One of them is a dummy, a fully white book of 256 pages that is an exact copy of another book I have, at least in size, weight, amount of pages and quality of the paper. Once full potentiality, carrying the fantasy of a thousand possible books, it is now charged with the memory of the one book it became and the composition process that led towards it.
Or take the small black notebook sitting next to it, its pages empty save for lineation. It's the one and only black notebook I possess, awaiting a story. A so-called Moleskine, it is not without history, for these notebooks are famous as the ones in which writer-traveller Bruce Chatwin recorded his personal “songlines”. Reaching now for Chatwin's eponymous book, I read: “In France, these notebooks are known as carnets moleskins: “moleskine”, in this case, being its black oilcloth binding. Each time I went to Paris, I would buy a fresh supply from a papeterie in the Rue de l'Ancienne Comédie. The pages were squared and the end-papers held in place with an elastic band. I had numbered them in series. I wrote my name and address on the front page, offering a reward to the finder. To lose a passport was the least of one's worries: to lose a notebook was a catastrophe.” .
Then there is a book with a green cover and faint lilac lettering: How To Do Things With Words. And next to it a bright pink one with green lettering: How To Do Things With Art. For now, I place them back on shelf. Also there: a yellow philosophy book that traces yet another beginning: Zur Welt kommen - Zur Sprache kommen. Yellow. And a stack of novels by Paul Auster, Italo Calvino and Enrique Vila-Matas I might want to delve into later on. .
Three more publications await my attention. They are all by Mette Edvardsen. They are all white with black lettering. The first one is a large size booklet that reads Opening. On the first page it says: “This text is a written documentation, a collection of notes, a list of sources, a performance score and a description of the piece Opening by Mette Edvardsen.” The second one is a book with a white cover, blank except for the spine, which reads every now and then. The third is a booklet with a mere list of words on flimsy paper that makes the words shine through. Its first word is “table”, the last one “black”. In between are all the words used by Mette Edvardsen in her performance Black. Here I will start, once more. .
The first page contains thirteen words, one word per line: “table / chair / lamp / shade / light / floor / there / here / one / two / three / steps / plant”. So far the words seem to match the actual situation in my working room. I turn the page. “here / there / water”. Here, the realities of words and things deviate, for I'm drinking coffee, not water. There, I do not hear a knock on the door, but ignore it anyway. A few pages ahead I read “sit / right / now / here / cup / coffee”. That feels better, somehow right. I'm reading the words and also reading my room, verifying whether these words exist out there, sounding their resonance beyond the page. Words and things.

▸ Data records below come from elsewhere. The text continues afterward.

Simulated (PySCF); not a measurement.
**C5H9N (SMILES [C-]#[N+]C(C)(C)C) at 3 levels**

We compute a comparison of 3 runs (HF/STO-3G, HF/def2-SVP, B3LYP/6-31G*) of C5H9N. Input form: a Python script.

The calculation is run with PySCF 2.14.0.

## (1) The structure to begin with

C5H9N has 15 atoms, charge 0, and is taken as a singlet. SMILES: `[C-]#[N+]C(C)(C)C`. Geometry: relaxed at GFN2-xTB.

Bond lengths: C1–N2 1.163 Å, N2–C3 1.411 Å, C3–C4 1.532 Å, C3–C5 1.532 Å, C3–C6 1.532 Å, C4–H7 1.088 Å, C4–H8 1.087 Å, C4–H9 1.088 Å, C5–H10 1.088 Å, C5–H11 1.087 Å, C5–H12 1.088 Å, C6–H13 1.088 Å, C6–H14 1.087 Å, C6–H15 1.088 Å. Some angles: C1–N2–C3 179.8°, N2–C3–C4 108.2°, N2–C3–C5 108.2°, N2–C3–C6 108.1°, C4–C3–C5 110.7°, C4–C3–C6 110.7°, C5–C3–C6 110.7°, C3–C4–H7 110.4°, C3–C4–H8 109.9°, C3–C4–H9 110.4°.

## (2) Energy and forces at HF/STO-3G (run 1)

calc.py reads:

Slowly my memories of the performance come back, but I try to inhibit them and read on. “small / book / big / print / two / three / sticks / and / one / stone / dead / things.” Now my mind travels to another collection of traces from Black, an installation in the theatre foyer with black objects arranged in a perpendicular grid, with one empty spot. A page before I had come across a “dog”, or at least the word “dog”. Maybe the animal is still running loose in the theatre. I imagine it sprayed over with mat black paint as well. The telephone goes and I try to ignore it but find I am distracted, can't tell exactly where I am, where my mind is. .
I start reading again from the beginning until “water”, the point of deviation. I know now there is “coffee” ahead, but some words will remain missing. For instance “jazz”, “crocodile”, “sunlight”, or “red / carpet”, not to mention the dust on top of it and the stories swept under. No wait, in the middle of the booklet “dust” is brought to “speak” and even “sing / song / say / yeah”. And then further on “the / shape / quite / distinct / but / obscured / by / dust” and even more “shapes / and / thickness / of / dust”. I now also remember “tiny / particles”, and looking for the words I discover a “carpet”! .
Again my memories of the performance come back, and again I try to inhibit them for a moment and carry on with reading. “cup / plant / chair / window”. I look out of the window and now don't want to inhibit my memories of the performance any longer. I flip through the booklet until I find the following words: “fresh / air / window / on / one / side / see / nothing / there”. Again I look out of the window, and though the glass is dirty I see something there. Nothing in the text, something out there. This doesn't feel right. I'm stuck. A window in a text isn't a window in the world isn't a window in the theatre. This is the actual point of deviation where one bumps into boundaries. As much as I like to compose my own experience as a reader or spectator, words and things and their particular organisation also have a hand in this, a thousand invisible hands. .
The characters in Paul Auster's novels often find themselves stuck in a situation, upon which they wipe out their past and start an altogether new life. These haphazard trajectories resonate with the music of chance and with American foundational myths, but foremost they embrace the literary possibility of a life in which experience and emotions are severed from memory. Whilst reading, I've always wondered where these realities go. And: who is responsible for these sudden beginnings and endings?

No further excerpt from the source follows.